This blog comes to us from Stefan Roots, blogger at Chester Matters blog, about the farming methods of Natania Schaumburg, farmer at the Ruth Bennett Farm in Chester, PA, inspired by her trip to Cuba.
(Chester, PA–June 11, 2019)—In preparation for the Bennett Community Farm’s upcoming season, the Chester Housing Authority decided to look south for inspiration and found it in Cuba, a nation where an increasing proportion of the agricultural production takes place in cities.
Natania Schaumburg, who manages CHA’s two-acre farm, spent nearly two weeks in the Caribbean country this past winter to learn more about the farmers’ small-scale, organic farming methods and food sovereignty (the right to healthy and culturally appropriate food) efforts, and apply some of the methods to Chester’s largest source for homegrown fresh, healthy food.
The techniques I learned about in Cuba will further our goals of producing the highest quality, nutrient dense produce without the use of chemicals,” said Schaumburg. “Some of the growing methods I saw while there inspired me to creatively use space that is otherwise unfit for growing.”
While in Cuba, Schaumburg visited 10 farms, ranging from small family farms with five to six employees to 25-plus acre farms with more than 150 employees. She learned how Cuban farmers creatively work with different spaces of land, whether it be with “organoponicos” (city gardens with raised beds), “backyard gardens” (an individually maintained plot for personal consumption only), or intensely terraced hillsides, which help prevent soil erosion and direct storm water.
Seeing the terraced hillsides has given me inspiration for further plantings on the hillside at the Ruth Bennett Community Farm,” said Schaumburg. “I’d love to one day have a productive fruit orchard on the hillside utilizing some of the methods I saw.”

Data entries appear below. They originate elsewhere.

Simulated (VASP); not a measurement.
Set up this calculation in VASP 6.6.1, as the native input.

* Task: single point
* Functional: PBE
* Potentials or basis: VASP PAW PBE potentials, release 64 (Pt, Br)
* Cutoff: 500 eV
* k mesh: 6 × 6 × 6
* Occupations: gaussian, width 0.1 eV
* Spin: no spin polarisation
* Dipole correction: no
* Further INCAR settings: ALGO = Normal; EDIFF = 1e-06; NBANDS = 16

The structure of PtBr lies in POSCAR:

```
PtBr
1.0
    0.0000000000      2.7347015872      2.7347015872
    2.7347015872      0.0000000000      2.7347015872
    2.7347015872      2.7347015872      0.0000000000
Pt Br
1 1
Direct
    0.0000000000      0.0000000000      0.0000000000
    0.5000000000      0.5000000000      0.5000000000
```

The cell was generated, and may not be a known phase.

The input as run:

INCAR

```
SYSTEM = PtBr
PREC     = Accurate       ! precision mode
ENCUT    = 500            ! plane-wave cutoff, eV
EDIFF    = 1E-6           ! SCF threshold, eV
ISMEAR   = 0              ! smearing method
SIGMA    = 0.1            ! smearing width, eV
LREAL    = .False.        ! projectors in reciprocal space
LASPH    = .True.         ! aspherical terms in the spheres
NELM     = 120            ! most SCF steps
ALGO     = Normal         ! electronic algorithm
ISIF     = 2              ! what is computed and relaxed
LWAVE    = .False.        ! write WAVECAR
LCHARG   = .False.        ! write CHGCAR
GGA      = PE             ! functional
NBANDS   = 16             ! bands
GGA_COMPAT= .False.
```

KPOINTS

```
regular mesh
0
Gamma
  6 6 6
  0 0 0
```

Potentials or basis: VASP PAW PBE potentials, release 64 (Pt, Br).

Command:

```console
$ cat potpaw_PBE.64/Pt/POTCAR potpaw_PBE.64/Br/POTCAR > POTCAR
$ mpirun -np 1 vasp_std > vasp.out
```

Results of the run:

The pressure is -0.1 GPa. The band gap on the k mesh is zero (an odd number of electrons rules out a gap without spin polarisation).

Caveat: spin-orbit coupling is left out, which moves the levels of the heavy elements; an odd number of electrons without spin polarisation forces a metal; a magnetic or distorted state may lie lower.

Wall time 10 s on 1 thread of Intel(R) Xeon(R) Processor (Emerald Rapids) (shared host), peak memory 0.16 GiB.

She was reminded of the benefits of intercropping, which involves planting beneficial plants alongside other main crops to deter harmful insects while attracting pollinators, and is excited to implement that method into the farm.
While some of the Cuban farmers’ methods were so drastically different than those used at the Bennett Farm—such as the fact that many farms use oxen to plow soil—Schaumburg commented that their philosophy was the same as the Bennett’s: Chemical-free produce is key to healthy bodies and healthy land.
That has been the guiding philosophy since the start of the Bennett Farm more than a decade ago—to give Chester residents access to fresh produce so they could lead healthier lives.
The first few years we had our fingers crossed hoping that our small community garden would survive,” said Steven Fischer, CHA Executive Director. “Once it survived those early years, we were able to expand it and bring in people like Natania who are sophisticated in urban farming. We make investments like the Cuba educational training trip to ensure this is a well thought out effort that has a course for the future.”
The Bennett Farm has been on a consistent year-over-year growth pattern, engaging more long-term funders and finding ways to be self-sufficient, such as selling the produce. This summer, CHA will run a weekly farm stand on Thursdays from June 6 through the end of October, supplying The Food Trust’s “Food Bucks” to customers who shop at the market and accepting EBT/ACCESS and WIC/Senior Farmers Market Nutrition Program (SFMNP) vouchers.